The villa was built by Adolf Loos and Karel Lhota in 1932 as a family villa for Prague's lawyer Josef Winternitz, his wife Jenny Winternitz, daughter Suzana and son Peter. Considered one of Loos' latest projects, the house has a lot of identical elements with the iconic Villa Müller, among other things, the so-called 'Raumplan'.
The Raumplan, with its rooms evolving around the central steps, allows visual connection among the different areas. Between the spaces, cut-out walls frame the views on diagonal directions, giving the interior an almost theatrical quality, often described as “voyeuristic“.
The use of glazed surfaces and the placement of mirrors in key places demonstrate a strategy of introspection and visual connectivity of the rooms characteristic of Loosian architecture, without these interfering in the functional separation between the different spaces.
The idea of the Raumplan was best expressed by the author himself: "My architecture is not conceived by drawings, but by spaces. I do not draw plans, facades or sections… For me, the ground floor, first floor do not exist… There are only interconnected continual spaces, rooms, halls, terraces… Each space needs a different height… These spaces are connected so that ascent and descent are not only unnoticeable, but at the same time functional.”
The first floor is divided into several smaller rooms featuring bedroom of Josef and Jenny Winternitz, two children's rooms, a bathroom, a toilet, a closet, and a guest room. Although original furniture was not preserved and there is still not enough information regarding the original appearance of each of these rooms, few of the typically Loosian details remained and were restored.
The closet still features original built-in wardrobes fashioned from maple wood, the bedroom features bed alcove with original built-in long light, all the rooms are still heated by original built-in radiators and the entire floor is painted in colors mixed according to the discovered fragments of the original paint from the 1930's.
The exterior of the Villa is, as in the case of Villa Müller, clean and without ornaments, divided only by terraces and windows, letting enough natural light into the interior - a typical approach of Loos's architecture practice. In the exterior design of this house, the arrangement of interior spaces can be perfectly distinguished through the shape and position of façade openings. For instance, this can be clearly observed in the three windows that overlook the terrace, making evident the double height of the living room.
Thanks to the bilateral projection of the masonry body on the first floor, the composition layout seems to take on the appearance of a twin between two volumes in the form of an inverted "L". This assembly of volumes is even more marked through the pergola of the terrace, built with linteled pillars and taking advantage of the chimney draft that linearly completes the prismatic shape.
The building is set into a 1700 sqm garden that hasn't changed since 1932; the original apple orchard is already gone, however, two cherry trees, Japanese tree peony and wisteria under the lower house terrace still grow in here.

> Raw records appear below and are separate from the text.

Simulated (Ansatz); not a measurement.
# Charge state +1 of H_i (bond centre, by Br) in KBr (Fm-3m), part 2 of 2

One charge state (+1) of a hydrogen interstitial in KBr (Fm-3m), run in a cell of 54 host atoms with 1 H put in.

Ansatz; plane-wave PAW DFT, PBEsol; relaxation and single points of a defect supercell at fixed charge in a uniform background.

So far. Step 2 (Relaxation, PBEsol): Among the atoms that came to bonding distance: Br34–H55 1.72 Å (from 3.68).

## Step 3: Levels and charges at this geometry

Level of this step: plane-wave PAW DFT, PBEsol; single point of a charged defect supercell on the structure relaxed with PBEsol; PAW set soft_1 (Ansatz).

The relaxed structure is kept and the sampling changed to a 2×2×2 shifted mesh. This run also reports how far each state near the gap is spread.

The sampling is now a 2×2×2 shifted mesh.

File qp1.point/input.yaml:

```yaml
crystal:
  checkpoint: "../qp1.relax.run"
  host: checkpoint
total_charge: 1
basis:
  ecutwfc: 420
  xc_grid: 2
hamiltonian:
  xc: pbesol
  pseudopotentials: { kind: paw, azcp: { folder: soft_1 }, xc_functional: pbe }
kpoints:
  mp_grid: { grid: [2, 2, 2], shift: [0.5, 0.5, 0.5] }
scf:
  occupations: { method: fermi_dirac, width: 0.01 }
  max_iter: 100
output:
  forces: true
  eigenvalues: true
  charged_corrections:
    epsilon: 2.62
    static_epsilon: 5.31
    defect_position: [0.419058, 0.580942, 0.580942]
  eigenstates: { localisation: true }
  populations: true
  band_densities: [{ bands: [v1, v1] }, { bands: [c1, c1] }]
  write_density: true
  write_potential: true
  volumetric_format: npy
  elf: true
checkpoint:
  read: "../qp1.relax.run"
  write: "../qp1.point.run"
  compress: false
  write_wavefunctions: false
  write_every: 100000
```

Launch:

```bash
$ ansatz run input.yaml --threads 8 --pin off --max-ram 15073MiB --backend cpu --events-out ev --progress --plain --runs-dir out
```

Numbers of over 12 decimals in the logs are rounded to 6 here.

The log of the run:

The house is entered through inconspicuous side entrance, with relatively confined space situated right behind it and covered with dark-stained wood and bricks. The confined space is connected to a staircase through which one can continue to the living room or to the basement.
Instead of self-concious ornamental design, Loos favored understated dress, anonymous furniture and efficient plumbing of the Anglo-Saxon middle class. Naturally, in this respect he had America in mind rather than England. In this he anticipated Le Corbusier's notion of the objet-type, the refined, normative object, spontaneously produced by the craft-based industries of the society. „If I want to eat a cupcake, I take one that is completely smooth, not one full of ornaments shaped like a heart or a horseman or an infant in arms “, Loos wrote in Ornament and Crime.